What books are you reading?

Mahar Mangahas

 

Pollster, Social Weather Stations; Op-Ed columnist (“Social Climate”)

 

MAHAR Mangahas

I just finished a few days ago “The Mystery of Olga Chekhova,” by Antony Beevor (biography/history).

 

Half-done: “Nausea,” by Jean-Paul Sartre (novel).

 

Newly started: “The Orange Girl,” by Jostein Gaarder (novel)

 

Next in line: “Berlin: The Downfall 1945,” by Antony Beevor (history).

 

One book leads to another.  Some weeks ago I came across “Berlin Diary,” by Anonymous, about how a German woman coped with the Russian invasion in 1945; its foreword by military historian Antony Beevor, whom I much admire from having read his books on Stalingrad and the Spanish Civil War years ago, assures us that the diary is genuine.

 

It’s about how she (a journalist who could speak Russian) had to act like a comfort woman in order to survive.  Her diary was suppressed for many, many years.

 

So I picked up and read “Paris in the Liberation,” by Beevor, i.e. WW2 up to 1944-1949, which includes accounts of De Beauvoir, Sartre, among many other fascinating people.

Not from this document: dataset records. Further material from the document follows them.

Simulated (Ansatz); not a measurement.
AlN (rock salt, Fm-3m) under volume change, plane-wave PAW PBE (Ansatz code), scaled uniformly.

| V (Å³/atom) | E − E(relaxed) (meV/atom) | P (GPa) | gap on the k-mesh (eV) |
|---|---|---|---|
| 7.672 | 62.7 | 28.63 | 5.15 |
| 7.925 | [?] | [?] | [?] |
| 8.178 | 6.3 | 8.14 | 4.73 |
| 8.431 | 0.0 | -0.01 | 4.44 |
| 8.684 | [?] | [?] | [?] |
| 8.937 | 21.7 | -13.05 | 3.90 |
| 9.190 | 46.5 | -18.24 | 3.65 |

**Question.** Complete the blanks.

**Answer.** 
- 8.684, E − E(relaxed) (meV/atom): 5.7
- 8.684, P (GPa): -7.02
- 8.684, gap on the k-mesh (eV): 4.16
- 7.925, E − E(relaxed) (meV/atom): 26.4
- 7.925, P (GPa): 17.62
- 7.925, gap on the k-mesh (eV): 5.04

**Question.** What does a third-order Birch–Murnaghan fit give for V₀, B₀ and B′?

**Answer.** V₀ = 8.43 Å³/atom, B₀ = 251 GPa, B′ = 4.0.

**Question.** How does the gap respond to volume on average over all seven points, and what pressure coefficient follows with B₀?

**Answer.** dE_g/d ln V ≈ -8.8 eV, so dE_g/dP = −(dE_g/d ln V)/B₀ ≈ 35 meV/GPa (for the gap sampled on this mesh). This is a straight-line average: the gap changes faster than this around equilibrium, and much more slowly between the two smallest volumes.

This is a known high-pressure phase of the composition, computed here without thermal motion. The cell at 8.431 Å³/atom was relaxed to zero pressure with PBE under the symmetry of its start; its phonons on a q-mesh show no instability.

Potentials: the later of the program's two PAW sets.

Since I prefer to learn people’s ideas from their fiction rather than nonfiction, I then read De Beauvoir’s “She Came to Stay” (an ancient copy was lying around) and am now midway in “Nausea” by Sartre.

 

Meantime, I found more Beevors in a bookstore, and read his “Mystery of Olga Chekhova” (German-blooded niece of Anton Chekhov; she left the USSR to become a film star in Nazi Germany, and secretly provided services for the NKVD) and will next read his Berlin, and afterward his D-Day.

 

The Gaarder book is a bargain book I found in Hong Kong and couldn’t resist.  His books, like “Sophie’s Choice,” are deceptively “for children.”  I go back and forth across more than one book at a time.  My son calls it “double-dipping.”